Is it inspiring or just average? What does Tom Wolfe go for – and why does Nora Ephron face the wall?
A book has been published that reveals the views some famous writers enjoy as the settle down each day in New York. But this is no straight photographic exercise. The views have been sketched by artist Matteo Pericoli in powerful line drawings that do more than report what happens outside the window, they seem ready to pass on a story.
For example one drawing simply shows three flights of a fire escape running down past the window. Looking through the handrails and steps you can see other windows opposite. Although there is nobody in the picture you instantly begin to imagine people on the stairs, do they belong there or are they intruders? The view is completely ordinary, boring even, but the way it is drawn adds the drama, hints at mysterious lives hidden behind the far curtains.
There are 63 views altogether and with each one Pericoli says he is trying to pull out into the open the workings of the city. He feels New Yorkers are not curious enough about their city, as an outsider who trained in Architecture in Milan he can’t get enough of it and would like to draw it all. As he says there are millions of New Yorks. Tom Wolfe says his New York is completely outside his window, he looked at 33 apartments before he settled on one – and it was chosen entirely for the view. To this day, he says, he doesn’t really know his apartment, only what’s outside it. This is the view that gave birth to his smash hit Bonfire of the Vanities. Like the book it’s intense, crowded and powerful.

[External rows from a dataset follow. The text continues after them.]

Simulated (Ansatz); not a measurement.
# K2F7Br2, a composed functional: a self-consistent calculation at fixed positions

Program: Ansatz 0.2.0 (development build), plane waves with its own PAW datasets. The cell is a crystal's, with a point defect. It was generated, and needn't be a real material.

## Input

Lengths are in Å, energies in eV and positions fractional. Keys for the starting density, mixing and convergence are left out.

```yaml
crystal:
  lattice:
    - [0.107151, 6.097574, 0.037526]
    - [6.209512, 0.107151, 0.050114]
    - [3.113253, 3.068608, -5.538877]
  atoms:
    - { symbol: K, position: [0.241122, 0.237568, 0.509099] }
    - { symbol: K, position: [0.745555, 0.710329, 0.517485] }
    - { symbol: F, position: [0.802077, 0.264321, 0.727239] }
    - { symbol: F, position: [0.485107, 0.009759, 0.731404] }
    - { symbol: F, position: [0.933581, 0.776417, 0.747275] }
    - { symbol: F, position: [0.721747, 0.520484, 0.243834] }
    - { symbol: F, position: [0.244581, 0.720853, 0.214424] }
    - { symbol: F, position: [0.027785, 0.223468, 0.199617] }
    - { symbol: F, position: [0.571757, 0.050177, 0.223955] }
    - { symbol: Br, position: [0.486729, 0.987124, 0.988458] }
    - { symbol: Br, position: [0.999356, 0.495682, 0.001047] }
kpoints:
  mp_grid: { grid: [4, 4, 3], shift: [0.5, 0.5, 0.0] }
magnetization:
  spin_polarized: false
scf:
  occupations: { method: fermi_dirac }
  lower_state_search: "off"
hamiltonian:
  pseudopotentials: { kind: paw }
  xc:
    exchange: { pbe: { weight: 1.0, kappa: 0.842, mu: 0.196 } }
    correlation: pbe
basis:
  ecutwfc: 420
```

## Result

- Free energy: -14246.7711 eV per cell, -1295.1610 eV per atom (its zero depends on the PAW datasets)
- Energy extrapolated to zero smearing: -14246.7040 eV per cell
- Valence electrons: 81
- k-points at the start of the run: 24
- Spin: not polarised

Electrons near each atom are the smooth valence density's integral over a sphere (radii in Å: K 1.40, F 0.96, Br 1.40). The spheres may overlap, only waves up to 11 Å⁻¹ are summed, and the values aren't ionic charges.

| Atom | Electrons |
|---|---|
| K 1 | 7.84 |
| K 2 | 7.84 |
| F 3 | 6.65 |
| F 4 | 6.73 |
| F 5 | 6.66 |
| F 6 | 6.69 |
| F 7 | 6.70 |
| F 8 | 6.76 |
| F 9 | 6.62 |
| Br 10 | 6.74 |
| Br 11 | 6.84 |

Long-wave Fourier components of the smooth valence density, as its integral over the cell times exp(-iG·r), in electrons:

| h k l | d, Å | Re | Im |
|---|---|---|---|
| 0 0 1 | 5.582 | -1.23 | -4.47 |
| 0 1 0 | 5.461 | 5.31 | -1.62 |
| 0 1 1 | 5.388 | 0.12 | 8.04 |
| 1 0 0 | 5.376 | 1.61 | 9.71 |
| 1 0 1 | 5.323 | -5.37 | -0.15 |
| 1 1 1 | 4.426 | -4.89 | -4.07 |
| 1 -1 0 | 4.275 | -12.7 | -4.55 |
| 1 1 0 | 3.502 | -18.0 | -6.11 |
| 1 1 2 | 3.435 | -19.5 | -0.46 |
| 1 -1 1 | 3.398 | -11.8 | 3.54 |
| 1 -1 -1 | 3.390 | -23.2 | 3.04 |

Film Director and screenwriter Nora Ephron has a view of the Chrysler building which she describes as her favourite building. “The absolute epitome of every glittery dream I have ever had about New York,” which is why when she works she faces the other way. “Or I would never get anything done!”
Is the view outside important to you, or simply distracting? As a writer you have to pour that concentration down onto the page, no matter what’s around you. The visualisation happens in your mind which is why, when you look at this book, you take more out of it than you actually see. The City Out My Window: 63 Views on New York, is published by Simon & Schuster.